FS-Net: Fast Shape-based Network for Category-Level 6D Object Pose Estimation with Decoupled Rotation Mechanism

Arch

  • Main Idea

    • Focus on category-level 6D pose and size estimation from a monocular RGB-D image.

    • Design box-cage an online 3D deformation mechanism for training set augmentation to increase the generalization ability of FS-Net and save the hardware source.

    • Method is shape feature-based.

    • Perform at 20 FPS (Close to real time conditions).

    • FS-Net can efficiently extract the category-level pose feature with fewer data.

    • Challenging of Category-level 6D pose estimation:

      • Variation of object shapes and color in the same category.

  • Contribution

    1. Propose a fast shape-based network [FS-Net] to estimate category-level 6D object size and pose. Due to the efficient category-level pose feature extraction, the framework runs at 20 FPS on a GTX 1080 Ti GPU.

    2. Propose a 3DGC autoencoder to reconstruct the observed points for latent orientation feature learning. Then design a decoupled rotation mechanism to fully decode the orientation information. This decoupled mechanism allows to naturally handle the circle symmetry object.

    3. Propose a novel box-cage based 3D deformation mechanism to augment the training data. With this mechanism, the pose accuracy of FS-Net is improved by 7.7%.


  • Model

    1. Use YOLOv3 to detect the object location with RGB input.

    2. Use 3DGC autoencoder to perform 3D segmentation and observed points reconstruction. The latent feature can learn orientation information through the process. Then, propose a novel decoupled rotation mechanism for decoding orientation information.

    3. Use PointNet to estimate the translation and object size.

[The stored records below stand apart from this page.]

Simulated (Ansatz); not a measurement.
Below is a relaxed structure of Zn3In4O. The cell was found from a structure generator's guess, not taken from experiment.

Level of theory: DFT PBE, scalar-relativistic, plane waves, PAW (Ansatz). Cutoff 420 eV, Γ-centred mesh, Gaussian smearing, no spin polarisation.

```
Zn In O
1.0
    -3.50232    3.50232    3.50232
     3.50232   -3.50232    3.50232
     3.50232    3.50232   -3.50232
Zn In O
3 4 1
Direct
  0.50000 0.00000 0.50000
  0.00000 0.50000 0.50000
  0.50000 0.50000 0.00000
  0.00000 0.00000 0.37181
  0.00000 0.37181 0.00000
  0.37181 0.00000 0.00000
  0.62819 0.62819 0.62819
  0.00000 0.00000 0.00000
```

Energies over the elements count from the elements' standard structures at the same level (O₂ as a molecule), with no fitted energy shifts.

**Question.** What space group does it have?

    Note: use the box-cage based 3D deformation mechanism to increase the generalization ability of FS-Net

    Model1 Model2


  • Data and Metrics

    • Dataset

      • NOCS NOCS
      • LINEMOD LINEMOD
    • Evaluation Metrics

      • Category-Level Pose Estimation

        • 3D IoU 25,50,75
        • n ◦ m cm
      • Instance-Level Pose Estimation

        • ADD-(s)

  • Result

    1. FS-Net is robust to the size of the training dataset and has good category-level feature extraction ability. Even with 20% of the training dataset, the FS-Net can still achieve state-of-the-art performance.

    2. 3D deformation mechanism significantly improves the robustness and performance of FS-Net.

    3. The average reconstruction error of FS-Net method is 0.86, which is 72.9% and 18.9% lower than that of [Shape-Prior] and [CASS] methods, respectively.

    4. FS-Net method achieves better pose estimation results via a simpler reconstruction task.

    5. For (Category-Level Pose Estimation) FS-Net method outperforms the other state-of-the-art methods on both accuracy and speed.

    6. Specifically, on 3D detection metric IOU 50 , FS-Net outperforms the previous best method, NOCS, by 11.7%, and the running speed is 4 times faster.

Note: For (Instance-Level Pose Estimation) FS-Net achieves comparable results on both accuracy [97.6%] and speed [20 FPS].


  • Limitation and Futur work

    • Future work
      • Adopt 3D object detection techniques to directly detect the objects from point clouds.